Painting Blog > Painting > Photographing the painting

Photographing the painting

Originally posted on February, 6, 2009

"Untitled" Golden Open acrylic on 100% cotton paper, 24,5cm x 18,5cm, 2009
"Untitled" Golden Open acrylic on 100% cotton paper, 24,5cm x 18,5cm, 2009

The last 2 days have been spent for the most part working on images in Adobe photoshop (and Adobe Lightroom). Over the years in the photographing of paintings I’ve had my best results photographing in direct sunlight. For me, simple is best. In the past, I’ve been the proud owner of sophisticated electronic umbrella lighting. And if you like to play with “stuff” this way this may be your cup of tea. The drawback, however, when we depend on sunlight is that for a good part of the year, it does not cooperate. As well of course, the sunlight changes of quality.(temperature) throughout the day and then it gets dark. Not to speak of rain and wind. Often conditions are not correct at the time we are ready to photograph a painting.

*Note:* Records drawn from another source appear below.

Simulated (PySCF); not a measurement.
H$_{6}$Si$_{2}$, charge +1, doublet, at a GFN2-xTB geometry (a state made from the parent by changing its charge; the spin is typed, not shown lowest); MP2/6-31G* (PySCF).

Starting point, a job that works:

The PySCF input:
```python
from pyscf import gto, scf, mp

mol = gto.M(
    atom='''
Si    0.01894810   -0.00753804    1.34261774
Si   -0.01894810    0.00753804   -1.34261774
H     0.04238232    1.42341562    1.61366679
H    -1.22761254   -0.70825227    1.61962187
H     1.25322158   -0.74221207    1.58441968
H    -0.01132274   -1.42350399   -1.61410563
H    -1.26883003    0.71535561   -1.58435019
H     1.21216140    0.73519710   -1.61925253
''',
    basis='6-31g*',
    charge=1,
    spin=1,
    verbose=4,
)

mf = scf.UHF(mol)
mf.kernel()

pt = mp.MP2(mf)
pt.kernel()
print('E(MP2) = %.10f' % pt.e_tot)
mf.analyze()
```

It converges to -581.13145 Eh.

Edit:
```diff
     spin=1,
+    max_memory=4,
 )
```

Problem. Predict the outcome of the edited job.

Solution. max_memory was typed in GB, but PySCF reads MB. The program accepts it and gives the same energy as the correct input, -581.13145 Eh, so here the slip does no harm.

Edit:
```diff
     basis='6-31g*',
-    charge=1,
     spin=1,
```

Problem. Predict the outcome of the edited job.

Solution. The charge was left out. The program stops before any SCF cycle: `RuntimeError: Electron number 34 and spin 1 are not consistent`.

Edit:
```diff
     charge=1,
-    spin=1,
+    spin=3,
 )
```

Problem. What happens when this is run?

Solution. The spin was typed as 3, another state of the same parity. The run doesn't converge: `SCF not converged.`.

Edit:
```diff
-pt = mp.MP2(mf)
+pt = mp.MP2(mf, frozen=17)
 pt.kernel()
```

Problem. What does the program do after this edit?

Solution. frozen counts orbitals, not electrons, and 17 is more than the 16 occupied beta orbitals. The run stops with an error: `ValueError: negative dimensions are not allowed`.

Enter photoshop. The ease of digital photograph includes the complexity of photoshop. In order to correctly render colors there is a fairly steep (for most people) learning curve to learning photo processing with photoshop.

Most painters, me included, have some difficulty with highly technical stuff of this sort. But the freedom to photograph and quickly post your work on a web site makes all of the effort a small price in my estimation.

The small painting above was done after the struggling with the larger one on canvas the day before I struggled also with this one as well.